These seem to be excellent arguments for keeping the age at 19. I am surprised that those arguments were rejected by the Committee. I realise the reasons why they were rejected, but I do not think they were convincing reasons; for my part I would fix the age for free marriage at 19.

From my experience as a lawyer, I conclude that any attempt today by parents to stop a child over that age from marrying by refusing consent does great harm. If a child applies to the court—and I have been involved in these cases, and we heard the experience of a magistrate earlier in the debate—the magistrates very nearly always give consent, but there remains a permanent bitterness between the parents and the child. I find these sort of cases extremely depressing and would like to see an end to them.

For contract and also for property I would propose that the age be fixed at 19 and—dare I say—for voting, too. On this particular point I agree with the minority report which comes out in paragraph 560, subparagraph (c): The age of majority in private affairs cannot logically be considered in isolation from the age of majority in public and civic affairs. This seems to me absolutely right. I realise the dilemma I am in, as my right hon. and learned Friend the Member for Warwick and Leamington said, in that I have been quoting from both the majority and the minority Report. On this point I can see no distinction between private and public affairs. If we make the age 19 for private affairs, we must be prepared to see the logic through, and allow it for public affairs as well. If a person is old enough to get married without his parents' consent at 19, old enough to have children and be responsible for them, and old enough to earn and keep unlimited income and capital, surely he is old enough to vote as well. I am not afraid of the political consequences. Not all these young people will be young Liberals. Some will not want to vote at all, but those who do will do so in a serious and responsible way. As has been said repeatedly, because we are fixing the age at 19, it does not mean that young people will necessarily be voting at 19. Many of them will still not be able to vote for the first time until after they have become 21. If we give young people responsibility in the private field, as I think we should, because in my opinion the Report is right, they will resent it if we do not give them any power or representation in the public field as well.

I come back, as the Committee did time and time again, to its conclusions in paragraph 71: For we feel extremely strongly that to keep responsibility from those who are ready and able to take it on is much more likely to make them irresponsible than to help them. By giving younger people the vote, we shall be taking a step in the right direction. I hope that we shall do this.

7.35 p.m.

Mr. Denis Coe (Middleton and Prestwich)

I wish to intervene only shortly in this debate. In doing so, may I apologise to the House for being unable to be present earlier on.

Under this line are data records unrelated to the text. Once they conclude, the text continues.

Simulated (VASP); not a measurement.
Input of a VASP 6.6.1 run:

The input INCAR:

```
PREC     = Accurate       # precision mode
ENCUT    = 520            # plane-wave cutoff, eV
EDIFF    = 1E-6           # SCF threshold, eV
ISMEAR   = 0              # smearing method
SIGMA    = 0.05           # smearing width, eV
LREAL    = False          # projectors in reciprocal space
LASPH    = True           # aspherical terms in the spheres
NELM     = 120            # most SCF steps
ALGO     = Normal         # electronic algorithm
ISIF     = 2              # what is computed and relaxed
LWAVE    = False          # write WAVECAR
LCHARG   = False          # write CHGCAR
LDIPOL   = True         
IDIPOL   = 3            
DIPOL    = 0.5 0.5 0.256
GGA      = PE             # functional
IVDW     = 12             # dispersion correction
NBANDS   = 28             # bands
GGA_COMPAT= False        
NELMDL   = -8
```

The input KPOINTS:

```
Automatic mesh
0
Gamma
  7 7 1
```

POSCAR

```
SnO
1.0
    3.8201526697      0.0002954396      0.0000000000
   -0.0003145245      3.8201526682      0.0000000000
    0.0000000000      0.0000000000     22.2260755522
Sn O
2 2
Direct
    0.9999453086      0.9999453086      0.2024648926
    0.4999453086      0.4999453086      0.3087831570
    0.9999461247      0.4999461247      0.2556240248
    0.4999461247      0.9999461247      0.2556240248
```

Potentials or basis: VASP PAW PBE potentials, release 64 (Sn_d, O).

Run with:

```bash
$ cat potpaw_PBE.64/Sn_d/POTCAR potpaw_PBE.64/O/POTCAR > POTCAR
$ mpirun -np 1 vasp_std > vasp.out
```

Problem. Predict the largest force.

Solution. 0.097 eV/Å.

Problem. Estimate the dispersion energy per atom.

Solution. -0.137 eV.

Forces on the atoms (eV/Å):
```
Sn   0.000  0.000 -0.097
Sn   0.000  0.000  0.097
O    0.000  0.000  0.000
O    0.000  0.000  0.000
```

Like other speakers, I congratulate the members of the Latey Committee for bringing a blast of realism into the true position concerning young people today. If for nothing else, their Report is a tremendous contribution to thought about this matter.

We in this House recognise the fact of earlier maturity. As an ex-teacher I want to comment very shortly on one of the general conclusions in paragraph 518 and one other point earlier on. That is where the Committee say: That the start which has been made in education at school in personal relationships and in the realities of family life should be developed much more fully. I wholeheartedly underline that point.

Already two quite remarkable things have been happening, particularly in secondary education, over the last decade or so. First, what is tremendously noticeable on going into secondary schools today, is the way in which children have developed a self-assurance which was not perhaps so evident in the days when we were at school. I believe this is because they have been helped through the attitude of the staffs of these schools to think for themselves and to find out as much as they can about issues, questioning them to the full. It is this sort of attitude which is contributing to this early maturity and is something which, as the Report rightly says and stresses, should be encouraged to the utmost extent.

The second remarkable thing which is also happening in our schools is the emphasis which is now being placed on community service. This is a fairly recent development in the way in which it is being carried out today. I hope that my right hon. Friend, the Minister of Education, will do all in his power to help headmasters, and masters and mistresses in the schools who are concerned with this, to encourage it still further, because sometimes the sort of community service which youngsters are in fact taking part in is partly held up because of administrative difficulties. It seems to me that this type of service is of great help in guiding this earlier maturity into the best possible ways of social development and social co-operation.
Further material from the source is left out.